The time has come for the Las Vegas Raiders to look at the long-term outlook of the quarterback position. The changing of the guard at the position facilitates itself to a sustained look at the position.
And that’s regardless of landing a veteran option such as Tom Brady.
Raiders general manager Dave Ziegler is adamant about building a sustainable winner in Las Vegas and a big component of that is drafting well and developing said prospects — something I’ve noted the team hasn’t done every well in the past, earlier this week.
But Ziegler is grappling with the long-term and short-term. Raiders owner Mark Davis is forgiving for Year 1, but he won’t be as lenient in Year 2. That means Ziegler and head coach Josh McDaniels must field a winner in 2023 — their Silver & Black tenure depends on it.
There’s an unquestioned immediate, short-term, need at the position. Jarrett Stidham, who started the final two games in Derek Carr’s stead, is an unrestricted free agent and it’s unclear the interest on both sides of a reunion for 2023. Carr will either be released or traded meaning Las Vegas has a glaring hole at the signal caller position.
There are potential “quick fix” options such as signing a veteran like Brady. He’s in the twilight of a storied career but is still capable. And his familiarity with Josh McDaniels’ offensive scheme dating back to their respective tenures with the New England Patriots. Ditto for fellow veteran Jimmy Garoppolo, another quarterback who is well-versed in the McDaniels’ offense. Those two would be on the pricier end, however.
There are also the “bridge” options such as bringing back Stidham or signing another familiar face for McDaniels in Jacoby Brissett. Like Brady and Garoppolo, Brissett spent time in New England operating the Patriots offense orchestrated by McDaniels. Of that group, Brissett spent the least time immersed in it as he was traded to the Indianapolis Colts after his rookie season. These two would be on the cheaper, fiscally responsible end.

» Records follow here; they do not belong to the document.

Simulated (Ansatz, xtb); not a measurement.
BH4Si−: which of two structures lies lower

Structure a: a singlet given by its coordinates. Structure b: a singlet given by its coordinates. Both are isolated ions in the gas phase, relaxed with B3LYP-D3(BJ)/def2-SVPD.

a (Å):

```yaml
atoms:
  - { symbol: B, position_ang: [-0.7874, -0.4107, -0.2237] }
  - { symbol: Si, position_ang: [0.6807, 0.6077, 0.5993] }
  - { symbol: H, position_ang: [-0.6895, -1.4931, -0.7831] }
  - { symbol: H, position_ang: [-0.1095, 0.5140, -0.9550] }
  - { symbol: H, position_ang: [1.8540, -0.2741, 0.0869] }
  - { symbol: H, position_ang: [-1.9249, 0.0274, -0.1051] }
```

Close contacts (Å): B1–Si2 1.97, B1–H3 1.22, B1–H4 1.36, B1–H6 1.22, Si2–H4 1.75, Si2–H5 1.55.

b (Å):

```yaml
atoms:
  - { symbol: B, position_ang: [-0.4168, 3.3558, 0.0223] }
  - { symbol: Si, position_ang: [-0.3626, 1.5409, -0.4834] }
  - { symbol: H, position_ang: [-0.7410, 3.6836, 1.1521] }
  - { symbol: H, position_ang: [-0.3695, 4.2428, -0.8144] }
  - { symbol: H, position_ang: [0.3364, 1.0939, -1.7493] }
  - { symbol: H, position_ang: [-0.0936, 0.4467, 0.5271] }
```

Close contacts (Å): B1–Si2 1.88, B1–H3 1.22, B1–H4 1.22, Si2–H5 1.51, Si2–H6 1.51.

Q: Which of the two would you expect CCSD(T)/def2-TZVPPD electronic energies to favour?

There are a variety of reports noting McDaniels isn’t keen on starting a rookie quarterback and instead wants to roll with a veteran as his starter. That’s all fine and dandy, but regardless of what the Raiders do on the free agency market, sustainability means cultivating talent from the draft pool. The 2023 NFL Draft quarterback prospects along with the Raiders owning the No. 7 and No. 38 overall selections lends itself to a scenario where Las Vegas picks one and has him sit and learn behind an established veteran. That’s a valuable experience, especially for a young signal caller seeing up close and personal how to execute McDaniels scheme.
Alabama’s Bryce Young and Kentucky’s Will Levis are the two oft one-two quarterbacks off the board in mock drafts. So potentially, Ohio State’s C.J. Stroud or Florida’s Anthony Richardson will be available for the picking. Or Las Vegas could look at Tennessee’s Hendon Hooker in the second or third rounds, respectively. There’s mid- to late-round options such as Stanford’s Tanner McKee, BYU’s Jaren Hall, and Georgia’s Stetson Bennett, amongst others. Any prospect would test the Raiders’ ability to scout, draft, and develop skills thoroughly, which is a must-happen.
But snagging a quarterback this upcoming draft — especially in the first two rounds — is more advantageous to the Raiders due to simply where they’re picking this year.
With a veteran at quarterback in 2023, the ideal-state scenario has Las Vegas winning more games. The byproduct of that is dropping the Raiders much lower in the draft order. That theoretically knocks the team out of the running for a top-tier quarterback prospect in the 2024 draft. Of course, Las Vegas could always trade up, but that means parting with other draft assets.